Not Cassandra, but an in-law

Not Cassandra, but an in-law

Friday, March 26, 2010

Ignorance Is Not Permanent - But Can Be

“The greatest ignorance is to reject something you know nothing about”


There is no lack of benighted individuals who believe that if something is not known, it can't be known.  Or that if something was once understood in a certain way, it can never be understood differently.  Examples of such individuals?  Just about anyone who follows 'ancient' or 'traditional' anything whose tenants are not subject to update, such as acupuncture, herbalism, flat-earth-ness, the purported writings of Nostradamus (poor man - perhaps the most misquoted human ever), or just about any religion.

Included, as well, are those whose science education in school was apparently so poor that they believe that any new discovery, new theory, or re-jiggered-to-explain-new-discoveries idea somehow 'threatens the Scientific Establishment' and therefore is automatically suppressed.

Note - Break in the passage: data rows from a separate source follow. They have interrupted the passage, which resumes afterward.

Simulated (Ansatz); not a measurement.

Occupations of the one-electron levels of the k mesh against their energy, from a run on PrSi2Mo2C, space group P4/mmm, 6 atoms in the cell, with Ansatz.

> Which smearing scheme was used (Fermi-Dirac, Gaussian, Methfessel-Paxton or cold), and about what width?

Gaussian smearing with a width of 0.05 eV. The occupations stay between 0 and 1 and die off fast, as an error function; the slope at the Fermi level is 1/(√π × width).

Adherents to any set of beliefs that could be refuted or adjusted by newer discoveries (like this charming new one, for example) but whose adherents firmly (sometimes hysterically) cling to those older beliefs exactly as originally presented can be suspected of not even being mammals, since mammals are notorious for their curiosity, their ability to rapidly calculate and implement changes to their understanding, and their willingness to experiment with what they have learned.  Oh, and their realization that what they know at this moment is not permanent.

As Cassandra is fond of saying, "We don't know how the world works.  We only know how we think the world works."

Here is a delightful example of learning in process, this time having to do with our best friends.



Does this mean that no one will ever know where dogs 'came from?'  Does it mean that dogs must have come from some unknowable place, since that place, at the moment, appears subject to revision and even, perhaps, disagreement?

Well, hell no, as Mabel Queen of Argos would say.  It just means that the science guys are not done yet with figuring out the origin of dogs.  Scientific discussion, like all real discussion, consists of floating ideas, considering them, critiquing them, adjusting them, then floating the new resulting ideas until everyone can finally agree that they can't find anything wrong with them.  Until a bit later, of course, when someone does find something wrong, and around we go again.

Mabel herself, unimpressed by human fretting over her origin, is actually most interested in the upcoming origin of her supper.  And she expresses that interest by staring at the kitchen door, since she is smarter than those Confucius chided when he wrote, “Real knowledge is to know the extent of one's ignorance.”  Mabel knows exactly where dinner comes from.  Unless that should change, in which case she will instantly adjust to that new knowledge.  You won't get any argument from her.